Discussion in 'Trading' started by LeonPhelps, May 10, 2007.
Someone had to say it.
How hard is hard?
God, I hope so but last time there was a dip and as China goes lower overnight, we'll wake up tomorrow with the DOW futures lower and the Bulls will just prop it back up. We need a steady decline for the next few sessions for the bears. Here's hoping for big institutional selling and more "profit taking" tomorrow....but I doubt it, the market is bullishly rigged.
Just let me see the DOW under 13k by months end.
I think you'll it within a couple days. It's probably going to hit 1460 or more by the end of this month if bad news tomorrow. Trendline already broken on chart today.
I'd be very careful this pullback to around the ema can be seen as a choice buying opportunity the major trend is still intact so why the doom and gloom?
The genius has spoken.
Actually, yes, I think it's possible we could get a solid pullback here. Before the open tomorrow, we've got the PPI and retail sales. Based on recent data those could be nasty, especially retail sales. Asian markets are getting hit as we speak. CPI comes out Tuesday.
And, on Monday well before US market open, we've got this little item that, hopefully, will get the boulder rolling down hill:
China's Inflation Probably Broke Central Bank Target (Update1)
By Nipa Piboontanasawat
May 11 (Bloomberg) -- Inflation in China, the world's fastest-growing major economy, probably breached the central bank's target ceiling for a second month as food costs soared, adding pressure on the central bank to raise interest rates.
Consumer prices gained 3.1 percent in April from a year earlier, according to the median estimate of 17 economists in a Bloomberg News survey, after jumping 3.3 percent in March. The statistics bureau will release the figures at 10 a.m. on May 14.
The central bank, seeking to cap price gains under 3 percent, may also be concerned that interest rates below the inflation rate will fuel stock-market speculation that propelled the CSI 300 stock index up 82 percent this year. With the benchmark one-year deposit rate in China at 2.79 percent, Chinese households are losing money on savings held at banks.

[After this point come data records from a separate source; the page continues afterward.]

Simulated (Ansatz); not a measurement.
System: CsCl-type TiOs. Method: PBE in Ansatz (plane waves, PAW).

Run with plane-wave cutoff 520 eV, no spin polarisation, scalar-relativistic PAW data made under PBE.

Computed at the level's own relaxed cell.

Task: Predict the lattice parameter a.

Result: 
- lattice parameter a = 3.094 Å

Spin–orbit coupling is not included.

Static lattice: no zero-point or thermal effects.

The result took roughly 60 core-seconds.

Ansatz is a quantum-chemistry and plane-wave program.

``Negative real interest rates are fueling excessive exuberance'' in the stock market, said Liang Hong, an economist at Goldman Sachs Group in Hong Kong. ``If left unchecked, asset inflation may soon advance into treacherous territory.'' Liang expects the central bank to raise interest rates three more times this year.
Among Chinese 20,000 households surveyed in February, a record high of 30.3 percent said they intend to invest their money on stocks and funds, according to the central bank.
I think the recent Fed statement's lack of enthusiasm about rate cuts may have ended the party we've enjoyed for the last month and a half.
Um maybe not so. The selloff today shifted pressure off those numbers. There is more leniency.
Unless they are very bad i'm sure we'll see a morning gap up
this move top to bottom will not be more than .5 sigma.
then we enter congestion with an upwards bias for the summer.
Hey, who knows, maybe we'll be up tomorrow, but the idea that there is more "leniency' with econ numbers because the market dropped a percent is pretty silly.